In the next letter of January 4 she says—
“I was last night at Lady Cowper’s concert, where there was much good company and good musick. The night before I was at an assembly at Mrs. Pitt’s, where I found Sir John Mordaunt playing at cards with Lady Hester Pitt; this might be accident, but among political folks one is apt to look deeper perhaps than the truth lies, but this and General Conway being received into grace and sent to Le Cas[239] to settle the cartel for exchange of prisoners, makes me suspect some coalition may be designed between the folks at Leicester House and the D(uke).... I am to go to the play with Miss Pitt to-morrow night. Mr. Garrick is to act Anthony, he will make but a diminutive hero; I should not think it a part he would shine in, but he has taken great pains about it.”
[239] He was sent to Sluys, for which the French is L’Ecluse, not Le Cas, to meet Monsieur de Bareil.
On January 18, writing to her husband, Mrs. Montagu says—
“It is apprehended the loss of the King of Spain[240] will be a misfortune to Great Brittain. There is a great conspiracy discovered in Portugal; it was at first surmised that the assassination[241] of the King arose from jealousy, but people now think there was more of ambition than jealousy in it. The Marquis of Tavora’s family had a nearer claim to the crown than that Duke of Braganza who got it, but not being personally so well qualified for so great an attempt, or for want of alliances or other means, they were quietly governed by Spain, but when the Braganzas gained the Royal dignity, they grudged it to them, and ambition and envy may easily form conspiracy and assassination. Twelve of the first nobility will be brought to the scaffold.”
[240] Ferdinand VI.
[241] Attempted assassination of Joseph I., led to the expulsion of the Jesuits.
ROUSSEAU
On the 24th occurs a very long letter to Mrs. Carter. In this mention is made of Rousseau: “There is a letter from Rousseau to Mr. D’Alembert[242] upon the project of settling a theatre at Geneva, which treats of Dramatical performances in general; it is ingeniously written and with great eloquence.” She also adds that she is sending Mrs. Carter Dr. Newton’s “Dissertation on the Prophecies,” Leland’s “Life of Philip of Macedon.”

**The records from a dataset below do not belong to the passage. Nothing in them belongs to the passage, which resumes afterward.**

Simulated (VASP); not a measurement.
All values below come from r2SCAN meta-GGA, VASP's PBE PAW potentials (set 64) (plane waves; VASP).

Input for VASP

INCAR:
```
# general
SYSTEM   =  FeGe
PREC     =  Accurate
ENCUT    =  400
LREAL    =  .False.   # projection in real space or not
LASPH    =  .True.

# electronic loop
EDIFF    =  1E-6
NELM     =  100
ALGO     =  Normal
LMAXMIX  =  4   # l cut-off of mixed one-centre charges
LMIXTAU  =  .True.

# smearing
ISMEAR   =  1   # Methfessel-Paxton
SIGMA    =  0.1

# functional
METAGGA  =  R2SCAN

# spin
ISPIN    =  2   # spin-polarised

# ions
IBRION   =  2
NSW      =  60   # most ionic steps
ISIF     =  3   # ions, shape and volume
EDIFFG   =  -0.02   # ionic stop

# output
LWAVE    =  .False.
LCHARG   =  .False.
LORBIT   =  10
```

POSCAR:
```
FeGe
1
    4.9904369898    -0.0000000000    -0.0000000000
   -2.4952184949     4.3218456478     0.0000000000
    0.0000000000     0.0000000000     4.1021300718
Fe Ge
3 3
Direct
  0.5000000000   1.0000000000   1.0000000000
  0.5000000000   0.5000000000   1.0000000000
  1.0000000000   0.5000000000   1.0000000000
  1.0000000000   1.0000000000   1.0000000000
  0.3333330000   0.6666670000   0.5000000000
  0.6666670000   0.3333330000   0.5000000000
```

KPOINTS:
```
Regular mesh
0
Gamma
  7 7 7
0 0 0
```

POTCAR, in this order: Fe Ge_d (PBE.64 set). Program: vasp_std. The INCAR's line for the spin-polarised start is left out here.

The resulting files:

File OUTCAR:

“Lord Lyttelton’s History is not yet ready to appear; the work goes on slowly, as the writer is scrupulously exact in following truth. His delicacy in regard to characters, his candour in regard to opinions, his precision in facts, would entitle him to the best palm history can claim, if he had not added to these virtues of History (if I may call them so) the highest ornaments of style, and a most peculiar grace of order and method.... I shall send you a treatise on the ‘Sublime and Beautiful,’[243] by Mr. Burke, a friend of mine. I do not know that you will always subscribe to his system, but think you will find him an elegant and ingenious writer. He is far from the pert pedantry and assuming ignorance of modern witlings; but in conversation and writing an ingenious and ingenuous man, modest and delicate, and on great and serious subjects full of that respect and veneration which a good mind and a great one is sure to feel, while fools mock behind the altar, at which wise men kneel and pay mysterious reverence.”